31 October 2009
Because Your Not Worth It. Thank Goodness!
Well, it had to happen. During the night there was a destabilisation of the space-time continuum, obviously centred on my apartment, and I've lost several weeks. It is simply the only explanation. Oh yeah! Well, how do you explain this then.....
Awaking this morning, I pulled on my best pair of tatty jeans and matching tatty t-shirt (I'm a tatty style-meister) and stepped out of the front door for one of my rambles of a Sydney location. Soon discovering myself barefoot, I re-entered my home to complete the ensemble with necessary footwear. Todays excursion would be to Bondi Junction shopping centre, to see the "beautiful" people.
Bondi Junction shopping centre is famous for ear candling and the largest collection of diet books on sale anywhere in the world. It is a place to see and be circumvented, especially if you do not reside in Sydney's eastern suburbs. From the moment I stepped inside the complex, the complete lack of gel in my hair and the wearing of shoes that cost less than dollars 200 singled me out. Even though it is still October there are a smattering of chri$tma$ decorations appearing in the hallways SO either the explanation in my first paragraph holds true or these are decorations they haven't yet taken down from last chri$tma$. I'm right aren't I ?

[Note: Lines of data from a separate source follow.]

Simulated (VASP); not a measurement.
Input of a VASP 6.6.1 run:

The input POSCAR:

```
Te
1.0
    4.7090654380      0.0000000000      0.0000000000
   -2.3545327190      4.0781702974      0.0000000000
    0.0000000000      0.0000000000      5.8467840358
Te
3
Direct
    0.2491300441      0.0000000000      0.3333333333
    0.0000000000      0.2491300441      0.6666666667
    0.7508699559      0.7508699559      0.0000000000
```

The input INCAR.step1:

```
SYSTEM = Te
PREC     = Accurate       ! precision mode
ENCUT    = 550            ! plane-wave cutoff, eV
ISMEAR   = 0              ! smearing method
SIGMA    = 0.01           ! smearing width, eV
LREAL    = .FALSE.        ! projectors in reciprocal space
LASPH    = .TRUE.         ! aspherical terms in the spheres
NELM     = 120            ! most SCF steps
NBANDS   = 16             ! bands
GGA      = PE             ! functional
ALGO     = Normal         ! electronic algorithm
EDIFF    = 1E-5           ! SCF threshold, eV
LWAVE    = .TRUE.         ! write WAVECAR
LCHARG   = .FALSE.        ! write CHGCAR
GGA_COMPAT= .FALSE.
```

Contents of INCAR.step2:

The "beautiful" people who swarm through Bondi Junction shopping centre are generally dressed like shit, but a much classier kind of shit as in expensive shit. At least compared to me. Which doesn't really say much. The fashion of the season with the ladies is a pair of thongs (expensive ofcourse) with matching coloured toenail polish (which is more expensive than the thongs). The fashion for the gentlemen is a thong wearing girlfriend with coloured toenail polish that matches his car. Trinny and Susannah are full of shit, and it appears that when it comes to todays fashion I may just be the next guru.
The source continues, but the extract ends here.